A lot of comments here on modern neutrino experiments which are great, but it sounds like you are interested in the very first experiment to do so. It won its creators a Noble Prize and was called “Project Poltergeist”. The name was somewhat a joke as seeing a neutrino would be like seeing a ghost.

The experiment was completed in 1956 by physicists Cowan and Reines. Reins had worked on the Manhanttan project and knew that an atom bomb would create absolutely huge amounts of neutrinos. As other commentors have said, Neutrinos do interact, it’s just incredibly rare. So if you are going to detect one you need a butload of neutrinos.

So Reines designed a method for detection. If you have a massive tank of water near a source of neutrinos there is a small chance the neutrino will interact with the hydrogen atoms creating a neutron and positrons. The positron would then interact with electrons in the water and annihilate each other and release 2 gamma rays. There was already a method to detect Gamma rays.

There was only one problem with this experiment. How do you build a water tank and gamma ray detector that can survive being 100m away from a nuclear explosion?

Turns out you can’t. Reines sat on this idea for many years (Cowan helped improve the design by adding Cadium Cholride to the water but thats beyond ELI5). Eventually another colleague let him know that these new devices called “Nuclear reactors” may create the butload of neutrinos needed to dectect.

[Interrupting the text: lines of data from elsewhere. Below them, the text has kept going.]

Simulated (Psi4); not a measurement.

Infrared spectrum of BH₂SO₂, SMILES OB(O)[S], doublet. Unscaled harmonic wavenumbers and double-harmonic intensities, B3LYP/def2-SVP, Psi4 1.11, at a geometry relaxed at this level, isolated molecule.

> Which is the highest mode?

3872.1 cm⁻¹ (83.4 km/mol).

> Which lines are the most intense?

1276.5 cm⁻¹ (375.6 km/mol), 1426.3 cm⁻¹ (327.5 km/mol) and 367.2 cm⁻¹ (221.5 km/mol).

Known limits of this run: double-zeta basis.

So Reines and Cowan set up their dector at the Savannah River Site where there were 5 reactors running. Their detector worked, they won a Noble Prize and the rest is history…

What would be the chance hitting the bulls eye if you put a darts board on its back next to the Empire State Building and threw a single dart of the observation deck?

It would be pretty much zero. Same as finding a single neutrino.

But if you would throw billions and billions of darts of the building, eventually one would land by chance in the bulls eye.

Neutrino detectors work the same. Literally gazillions of neutrinos pass through, but only a few hit the core of a heavy water atom, generating a detection event.